Pittsfield High Graduation Celebrates Service
Pittsfield High School Senior Class President Thomas D. Reilly addresses the commencement crowd. More photos here.
LENOX, Mass. — Much was familiar about the 83rd commencement exercises for PHS.
Except what PHS stood for.
"As the graduates know, we have tried to engrain certain expectations about what it means to be a student — what we call PHS," first-year Pittsfield High School Principal Matthew W. Bishop told the crowd at Tanglewood's Koussevitzky Music Shed.
"Class, for the last time, PHS stands for: Personal achievement, Honorable actions and Strength in community."
Bishop was gratified by the number of soon-to-be-grads in the class of 225 who joined him in reciting the three elements of the school's code of behavior.
He was more gratified by the way the members of the class of '14 have lived it.
"They have shown personal achievement with all the academic awards and scholarships earned and by being here today," Bishop said. "They have shown honorable actions through the multitude of volunteer hours — whether it was collecting items for Soldier On or collecting close to 400 signatures at Third Thursday to help stamp out the 'R word.'
"They have demonstrated strength in community by making a commitment to uphold these expectations as a class and by having an outstanding, successful Senior Week. As a group, you have been facilitators of positive change in our school."
The senior class president reminded his classmates that in as they transition away from high school, they will have even more power to affect change.
"It's a major accomplishment for all of us to be here," Thomas D. Reilly said. "Receiving our high school diplomas may not mean we're ready to go out and conquer the entire world, but it gives us a lot of freedom in our lives.
"From now on, we get to choose what we do. We get to choose the paths that we take."
Bishop expressed confidence that the graduates are equipped to choose the right paths.
"Your journey through PHS has presented you with opportunities to fail and opportunities to succeed," he said. "We hope these opportunities have taught you all valuable lessons. These lessons may not have taken place in a classroom or been measured by a test, but they're some of the most important things you could have learned at PHS.

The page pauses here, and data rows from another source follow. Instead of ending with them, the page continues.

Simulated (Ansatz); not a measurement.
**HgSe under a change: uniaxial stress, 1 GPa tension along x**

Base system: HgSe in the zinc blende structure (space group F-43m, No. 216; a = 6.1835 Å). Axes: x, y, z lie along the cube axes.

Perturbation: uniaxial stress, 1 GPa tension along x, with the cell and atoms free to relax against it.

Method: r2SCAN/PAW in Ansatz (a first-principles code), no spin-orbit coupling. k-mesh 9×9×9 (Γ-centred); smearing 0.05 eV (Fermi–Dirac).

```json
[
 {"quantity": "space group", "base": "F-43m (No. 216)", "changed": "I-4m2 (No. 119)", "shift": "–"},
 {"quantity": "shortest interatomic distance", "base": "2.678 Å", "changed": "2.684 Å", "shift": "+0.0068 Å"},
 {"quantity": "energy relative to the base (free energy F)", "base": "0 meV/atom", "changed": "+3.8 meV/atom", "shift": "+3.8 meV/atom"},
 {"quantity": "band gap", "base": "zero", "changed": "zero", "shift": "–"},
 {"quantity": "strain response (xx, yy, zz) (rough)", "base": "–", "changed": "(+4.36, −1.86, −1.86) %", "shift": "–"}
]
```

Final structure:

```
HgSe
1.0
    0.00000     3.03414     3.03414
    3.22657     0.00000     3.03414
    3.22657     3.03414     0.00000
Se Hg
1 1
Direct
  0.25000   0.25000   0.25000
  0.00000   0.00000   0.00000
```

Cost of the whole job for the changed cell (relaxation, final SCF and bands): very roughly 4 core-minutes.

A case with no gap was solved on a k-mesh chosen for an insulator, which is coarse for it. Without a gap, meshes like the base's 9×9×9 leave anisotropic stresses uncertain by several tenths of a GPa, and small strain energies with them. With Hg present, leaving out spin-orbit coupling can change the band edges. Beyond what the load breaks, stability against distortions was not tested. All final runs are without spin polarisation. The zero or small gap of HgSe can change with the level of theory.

"I hope your time here taught you to be active participants in life. Being active in life is more than just being busy. Being busy is easy. But purposefully seeking opportunities, knowledge and experiences to learn from and better yourself is a challenge. And it is what we mean by being lifelong learners."
Sunday was a day to pause on the road of life and acknowledge how much the graduates have learned in the first 18 or so years of life.
Many will be going on to continue their formal education in colleges and universities.
School Committee Chairwoman Katherine Yon noted that the class had earned an aggregate of more than $1.7 million in scholarship assistance, including scholarships from schools ranging from American University to Northeastern University.
Nearly 100 members of the class got started on their college educations early by taking at least one Advanced Placement course.
Ten members of the class were recognized on Sunday for outstanding academic achievement at Pittsfield High, finishing in the top 10 of the class by grade-point average: Nina Dallenbach, Yonaton Kaufman, Courtney McMahon, Dimitri Pixley, Rachele Rosiello, Maxwell Spence, Daniel Tagliaferro, Alice Thomasson, Jason Turner and Zachary Williams.
Yon reminded the graduates that not all their lessons were learned in books.
"You knew it wasn't all about yourself," she said. "You decided to join Peace Jam and work for a greater cause. You became a Best Buddy and made a friend for life with a very special person. You supported needy families during the holidays. You even worked together with Mr. Bishop in his first year as principal to try to make Pittsfield High a better place.
"Those are only a few examples that show us the journey wasn't all about reading, writing and arithematic. It was about discovering who you are and what you are capable of. It was about learning the importance of unselfishness, reaching out to others and learning to be responsible to community."
Pittsfield Superintendent of Schools Jason P. McCandless told the graduates that he did not remember any of the speakers from any of the four commencements he has attended as a graduate. But he borrowed a few words from great speakers who he hoped could inspire the PHS graduates. McCandless quoted Maya Angelou, Cicero, Buddha and John F. Kennedy in a speech that focused on gratitude and service.
"In his 1963 Thanksgiving Day proclamation, John Fitzgerald Kennedy said, 'As we express our gratitude, we must never forget that the highest appreciation is not to utter words, but to live by them,' " McCandless said. "Graduates, living your gratitude with every thought, every step, every word, every day is the highest form of thanksgiving."